Neural network Mapping on dragonfly
In this section, since the neuron mapping method has a direct effect on network timing, first, we present a method for mapping neurons on dragonfly topology’s nodes and then schedule a proper timing for communication between neurons. Since it is very likely that in a hardware accelerator, the number of neurons is much greater than the number of cores, it is necessary that by using an appropriate technique, neurons are classified and each category is written on a processor core.
In many previous works, neurons of a layer were placed on a node or cluster of nodes. In this case, some of the nodes that only contain the input layer’s neurons, are only sender and some nodes that contain an intermediate layer’s neuron, will be sender in a phase (to the next layer) and receiver in the other phase (from the previous layer). Therefore, the network traffic load will not balance among all nodes. To fix this problem in our proposed architecture, we put neurons from different layers in one category. With this technique, each category will contain neurons from all neural network’s layers. So, if each category is mapped on a processor core, that processing core at any moment should send the data generated from its neurons and at the same time receive the data from other categories (other processing cores). As a result, at the same time, it will be both sender and receiver. In this mapping model, all nodes are identical and are doing the same work.

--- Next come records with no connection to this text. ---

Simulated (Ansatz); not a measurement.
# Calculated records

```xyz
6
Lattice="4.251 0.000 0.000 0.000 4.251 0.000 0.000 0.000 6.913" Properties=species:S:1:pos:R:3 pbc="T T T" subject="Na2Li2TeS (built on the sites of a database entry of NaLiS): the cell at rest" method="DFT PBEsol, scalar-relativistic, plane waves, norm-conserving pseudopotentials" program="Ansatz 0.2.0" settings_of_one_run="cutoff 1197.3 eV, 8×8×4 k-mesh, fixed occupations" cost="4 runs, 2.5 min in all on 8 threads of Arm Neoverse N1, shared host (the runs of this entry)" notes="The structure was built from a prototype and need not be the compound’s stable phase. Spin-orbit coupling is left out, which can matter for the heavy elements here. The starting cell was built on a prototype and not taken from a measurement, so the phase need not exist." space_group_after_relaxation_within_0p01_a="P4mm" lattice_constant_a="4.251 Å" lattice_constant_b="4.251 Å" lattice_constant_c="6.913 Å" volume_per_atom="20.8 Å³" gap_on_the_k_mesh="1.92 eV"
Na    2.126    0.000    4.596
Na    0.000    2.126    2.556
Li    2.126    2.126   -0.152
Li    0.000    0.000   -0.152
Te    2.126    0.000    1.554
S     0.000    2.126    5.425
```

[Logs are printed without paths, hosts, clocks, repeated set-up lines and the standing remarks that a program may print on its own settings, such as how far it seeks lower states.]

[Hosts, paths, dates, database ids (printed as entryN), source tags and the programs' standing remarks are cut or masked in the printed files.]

As shown in Figure 5, Categorization technique is applied to a multi-layered network which each layer contains 16 neurons And categories are regularly mapped on processing elements of an on-chip network with mesh topology. In this mapping model, the number of neurons in layers are not required to be the same and if the number of neurons in the input and output layers is less than the intermediate layer (which is usually the case) a different number of neurons in a layer can be maintained in each category. Also, if it is necessary, it is possible to put several categories in a network node on a chip. By doing this, all processing cores will have the same load and the generated traffic will distribute in a balanced way throughout the network. Communication between neurons in this model is a special traffic model Where each node sends its data to all other nodes and receives data from all other nodes.